19 Nov The Ripple Effect – How water scarcity and climate change are changing the way we think of water
The Ripple Effect – How water scarcity and climate change are changing the way we think of water
We need water. It is essential for the flourishing of all life on earth, and yet we already do not have enough. This simple fact combined with predicted climatic events, such as megadroughts and increased desertification in Sub-Saharan Africa, exposes a larger challenge.
To have enough water in the right places, at the right times, for how our world is projected to change in the next 5 years, let alone the next 25, we need to start taking saving our water as seriously as we take saving our money.
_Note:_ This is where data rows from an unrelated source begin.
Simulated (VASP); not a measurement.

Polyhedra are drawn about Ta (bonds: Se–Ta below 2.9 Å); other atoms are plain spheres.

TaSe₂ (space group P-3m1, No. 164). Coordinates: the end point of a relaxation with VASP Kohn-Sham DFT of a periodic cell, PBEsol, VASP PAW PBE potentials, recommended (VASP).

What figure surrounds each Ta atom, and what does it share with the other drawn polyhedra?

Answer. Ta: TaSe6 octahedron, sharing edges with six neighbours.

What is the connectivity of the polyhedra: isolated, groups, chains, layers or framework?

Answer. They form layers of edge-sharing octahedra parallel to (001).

Our water sources are already exacerbated by a growing agricultural industry, rapid urbanisation, and by exploding populations in areas already deprived of water. Despite rainfall variability being well documented in Africa, it is estimated that by 2025, 52 % of countries worldwide expected to be facing water shortages will be African. A clear indication that we are failing to realise the importance of our limited water resources.
COO of the leading water tank manufacturer Abeco Tanks, Mannie Ramos Jnr, believes that even as we head into our rainy season or as water restrictions are lifted, we need to take a proactive stance towards saving water.
“There is a shift taking place where people are starting to change the way they think about water and planning ahead, especially after years of drought in Cape Town. Even though the City of Cape Town has lifted water restrictions, the reality of facing day zero has made Capetonians more aware of water scarcity,” says Ramos Jnr.
While awareness is known to drive change, it only happens when closely followed by action.
“If we view water as a scarce resource, even in times of oversupply, and make sure to conserve and plan head for times when that resource is not freely available, then we are better prepared to deal with the water crisis,” adds Ramos Jnr.
He uses the analogy of protecting another not so natural resource – information. With cybercrime seen as a very real threat, organisations are using technology solutions and strategies to secure and back up that data.
For example, banks take every effort to secure the hard-earned money of their customers – behind physical vaults or digital cyber security solutions.
He adds that banks also understand the importance of planning ahead for water scarcity as Abeco has supplied tanks to all of the banks in South Africa.
The solution is simple and effective, water storage tanks. Water tanks have been used for centuries with the earliest water storage systems documented in the bronze-age, 3000 years BC.
Water tanks are used in a multitude of applications such as drinking water, fire suppression, agricultural irrigation, chemical manufacturing and rainwater harvesting, to name a few.
He notes that using water tanks for rainwater harvesting can also reduce an organisation’s environmental impact, especially as climate change and water scarcity are challenges to achieving sustainable development on the continent.
Having said that, it is difficult to fathom why all organisations, industry and government departments do not have water storage tanks to protect their operations.
Water tanks are a highly effective answer to the solution and with the range of capacities offered, from 20 000 litres up to 10 Million litres, any organisation – small or large – community or residential can all save water for a not-so rainy day.
While it is good that the South Africa’s National Climate Change Response White Paper and the National Development Plan are prioritizing the immediate and observed threats of climate change to the country’s society, economy and environment, without proactively saving water through rain harvesting, water tanks, water recycling, and changing our attitude towards water, little progress will be made.
The negative impact of our negligent attitudes towards continuous access to this irreplaceable resource is but a drop in the ocean in comparison to what will happen if we don’t start saving water for a not-so-rainy day and start implementing, sustainable, water continuity solutions such as large scale water tanks.